Myanmar leader Aung San Suu Kyi has said she did not use the term Rohingya to refer to the Muslim minority facing persecution by the military, which the United Nations has accused of ethnic cleansing, in her first address to the Buddhist-majority nation on the crisis as she did not want to use “emotive” terms for an already affected population.
Suu Kyi on Tuesday condemned rights abuses in Rakhine State, where violence that began last month has triggered an outflow of 421,000 Rohingya Muslims to seek refuge in neighbouring Bangladesh, and said violators would be punished.
But, she did not blame the army or address allegations of ethnic cleansing, drawing cool international responses.
She mentioned the Rohingyas by name only once in reference to the armed militant group – the Arakan Rohingya Salvation Army (Arsa) in her address.
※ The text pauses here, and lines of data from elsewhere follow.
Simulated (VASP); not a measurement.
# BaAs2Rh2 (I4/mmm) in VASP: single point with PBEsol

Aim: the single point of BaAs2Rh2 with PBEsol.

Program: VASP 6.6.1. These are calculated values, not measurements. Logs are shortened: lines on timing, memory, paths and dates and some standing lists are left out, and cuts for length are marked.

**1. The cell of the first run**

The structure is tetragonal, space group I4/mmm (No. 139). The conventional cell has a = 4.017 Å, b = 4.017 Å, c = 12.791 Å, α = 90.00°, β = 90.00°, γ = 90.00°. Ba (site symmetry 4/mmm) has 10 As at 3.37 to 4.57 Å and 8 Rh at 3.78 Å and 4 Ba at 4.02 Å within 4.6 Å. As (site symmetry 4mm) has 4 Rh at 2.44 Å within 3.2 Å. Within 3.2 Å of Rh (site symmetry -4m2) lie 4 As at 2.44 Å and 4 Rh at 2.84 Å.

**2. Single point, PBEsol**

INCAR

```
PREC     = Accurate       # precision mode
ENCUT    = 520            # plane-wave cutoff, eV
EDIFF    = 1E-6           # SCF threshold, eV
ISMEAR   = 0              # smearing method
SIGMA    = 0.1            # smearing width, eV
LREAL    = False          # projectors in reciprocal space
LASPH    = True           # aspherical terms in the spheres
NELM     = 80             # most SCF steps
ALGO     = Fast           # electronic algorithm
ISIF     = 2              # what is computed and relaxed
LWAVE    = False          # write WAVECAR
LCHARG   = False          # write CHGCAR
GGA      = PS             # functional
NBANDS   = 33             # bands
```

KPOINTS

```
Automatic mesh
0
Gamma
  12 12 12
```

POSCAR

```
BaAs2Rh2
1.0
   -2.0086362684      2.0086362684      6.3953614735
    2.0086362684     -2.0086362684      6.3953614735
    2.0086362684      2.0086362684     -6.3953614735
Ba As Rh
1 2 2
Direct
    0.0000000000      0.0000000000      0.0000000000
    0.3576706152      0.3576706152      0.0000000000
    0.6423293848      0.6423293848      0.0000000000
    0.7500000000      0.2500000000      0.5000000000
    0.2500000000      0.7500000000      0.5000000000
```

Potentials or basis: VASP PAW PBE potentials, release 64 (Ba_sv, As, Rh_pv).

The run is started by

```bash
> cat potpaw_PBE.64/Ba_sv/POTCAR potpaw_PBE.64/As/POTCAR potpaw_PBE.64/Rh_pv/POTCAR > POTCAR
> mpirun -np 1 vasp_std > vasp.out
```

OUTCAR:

“There has been a lot of controversy with regard to the term used to describe the Muslims in Rakhine as there are those who want to call themselves as Rohingyas or who want to refer to the Muslims there as Rohingyas. There are those who want to call themselves as just Bengalis, which are not ethnic Rakhine,” Suu Kyi told ANI in Myanmar’s capital Naypyitaw in an exclusive interview.
“I think instead of using this emotive term as it is ‘highly charged’, it is better just to say Muslims. It’s just a description that nobody can deny. We are talking about the Muslim community in the Rakhine state, and I do not see any point using terms that inflame passions further,” she added.
Amnesty International said Suu Kyi and her government are “burying their heads in the sand” over the violence tearing through Rakhine state and criticised her for failing to use a televised address to condemn the army for alleged abuses.
Petitions online have even called for ‘Daw Suu’ to be stripped of her Nobel Peace Prize, saying her response has not been enough.
When asked to make a distinction on whether the Rohingya issue was a humanitarian or a socio-economical crisis, the de-facto leader called it “a humanitarian issue, which has risen out of long-term social-economic problems. The problems of the Rakhine state go back to the 19th century.”
“We have to deal with it and resolve it. And obviously, it is not something we can do overnight and it’s not something we can find simple answers to, because building up trust and harmony between the two communities that have been hostile to one another is not easy,” she said.
“But there are places in the Rakhine state, where the communities live in a harmonious way and we want to see why it is not possible in some other places.”
The latest unrest in the troubled Rakhine state was sparked by attacks on police stations across the state last month, blamed on a newly emerged militant group, the Arsa.
Suu Kyi said on Tuesday she does not fear global scrutiny over the Rohingya crisis, pledging to hold rights violators to account and to resettle some of the Muslims who have fled army operations in her country. But she offered no concrete solutions to stop what the UN calls “ethnic cleansing”.
Suu Kyi also defended her country from international criticism and said “more than half” of Rohingya villages were not affected by the violence and invited diplomats and foreign observers to visit them to see “why they are still there when they are surrounded by a state of turmoil”.
UN human rights investigators have said they needed “full and unfettered” access to Myanmar to investigate the grave and ongoing crisis, but the government renewed its rejection of the probe.